I was awoken in the night by lots of beeps from the surrounding seemingly 24-hour CBD and also from Chris stumbling to the bathroom and greeting me with "alright mate. I'm just gonna be sick" and then I could almost hear the squeaks and grating of him forcing bits of partially digested lumps of steak and chips down the plughole in the shower. [ ;) I couldn't really Chris, it's ok.]
Hungover on Saturday, after watching a lot of TV, we decided to go out, do some shopping, touristy things. We could still meet some birds even, although this was mainly due to the relaxed attitude to avian wildlife in a fast food chain.

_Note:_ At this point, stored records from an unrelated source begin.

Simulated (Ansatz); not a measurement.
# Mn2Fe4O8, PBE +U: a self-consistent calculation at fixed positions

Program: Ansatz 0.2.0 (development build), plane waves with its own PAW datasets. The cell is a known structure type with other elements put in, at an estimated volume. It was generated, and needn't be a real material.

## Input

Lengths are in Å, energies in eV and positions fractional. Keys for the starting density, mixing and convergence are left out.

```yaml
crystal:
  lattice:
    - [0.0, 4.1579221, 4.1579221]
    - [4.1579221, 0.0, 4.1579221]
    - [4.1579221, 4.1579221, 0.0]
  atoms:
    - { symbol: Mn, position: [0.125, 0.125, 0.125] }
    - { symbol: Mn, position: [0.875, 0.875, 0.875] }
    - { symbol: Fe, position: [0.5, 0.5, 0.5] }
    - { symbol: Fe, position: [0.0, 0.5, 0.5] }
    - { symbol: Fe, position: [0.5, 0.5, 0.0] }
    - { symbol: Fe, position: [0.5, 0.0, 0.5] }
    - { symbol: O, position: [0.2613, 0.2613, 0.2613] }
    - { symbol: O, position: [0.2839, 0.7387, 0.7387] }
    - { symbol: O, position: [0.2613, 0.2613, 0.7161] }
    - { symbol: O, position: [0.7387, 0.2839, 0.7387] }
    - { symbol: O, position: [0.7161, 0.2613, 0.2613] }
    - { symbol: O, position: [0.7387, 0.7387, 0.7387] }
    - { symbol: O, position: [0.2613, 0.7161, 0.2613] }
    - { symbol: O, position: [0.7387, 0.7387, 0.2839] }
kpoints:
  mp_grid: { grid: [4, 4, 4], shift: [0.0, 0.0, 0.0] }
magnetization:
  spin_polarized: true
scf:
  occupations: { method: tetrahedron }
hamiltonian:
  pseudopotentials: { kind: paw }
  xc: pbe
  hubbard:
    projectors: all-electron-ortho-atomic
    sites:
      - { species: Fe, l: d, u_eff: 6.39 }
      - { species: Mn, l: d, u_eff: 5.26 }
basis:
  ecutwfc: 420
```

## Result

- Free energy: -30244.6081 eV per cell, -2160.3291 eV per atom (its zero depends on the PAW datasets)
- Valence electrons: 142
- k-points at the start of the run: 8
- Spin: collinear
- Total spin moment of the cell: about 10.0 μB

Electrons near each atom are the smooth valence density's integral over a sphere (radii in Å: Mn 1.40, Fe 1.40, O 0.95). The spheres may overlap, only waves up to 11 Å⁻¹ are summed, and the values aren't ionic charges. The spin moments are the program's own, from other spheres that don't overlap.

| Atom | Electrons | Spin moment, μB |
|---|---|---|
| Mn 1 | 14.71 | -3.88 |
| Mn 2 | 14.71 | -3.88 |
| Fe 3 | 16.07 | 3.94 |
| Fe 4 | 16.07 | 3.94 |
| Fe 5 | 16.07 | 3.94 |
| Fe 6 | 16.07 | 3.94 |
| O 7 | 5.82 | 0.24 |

More drinking beer, eating food and watching TV and then it was time to go out again. We walked around a bit. The streets seemed to be full of people, just as much as the day time, which was encouraging. A bit of drinking and checking out trendy bars (well....one....but that involved beer, rum, whiskies (Laphroig, Talisker and Jamesons) and some cocktails), we ended up in a place called Softbelly Bar. We talked to 2 girls. They turned out to be sisters (from a family of 11...one girl was 22, and the other looked in her late 20s), and from Penrith in Western Sydney. They were quite keen to chat to us, but soon seemed to change to very disinterested (maybe it seemed to me like they were a bit boring)...although the girl I was talking to was studying English something (Language I think) at uni in Sydney and so the normal questions followed; what do you want to do after your course? Do you like learning about English? Why do you enjoy it? What is your most favourite fact about the English language?! I find that this is a good format of question to ask people. She replied with one of my personal favourite facts of all time. I was so amazed that she actually told me this. Maybe the first time that anyone has ever said this fact to me! This is the fact (prepare to be amazed....): Why is beef called beef but comes from a cow, pork is called pork but comes from a pig, and chicken is called chicken, but comes from a chicken?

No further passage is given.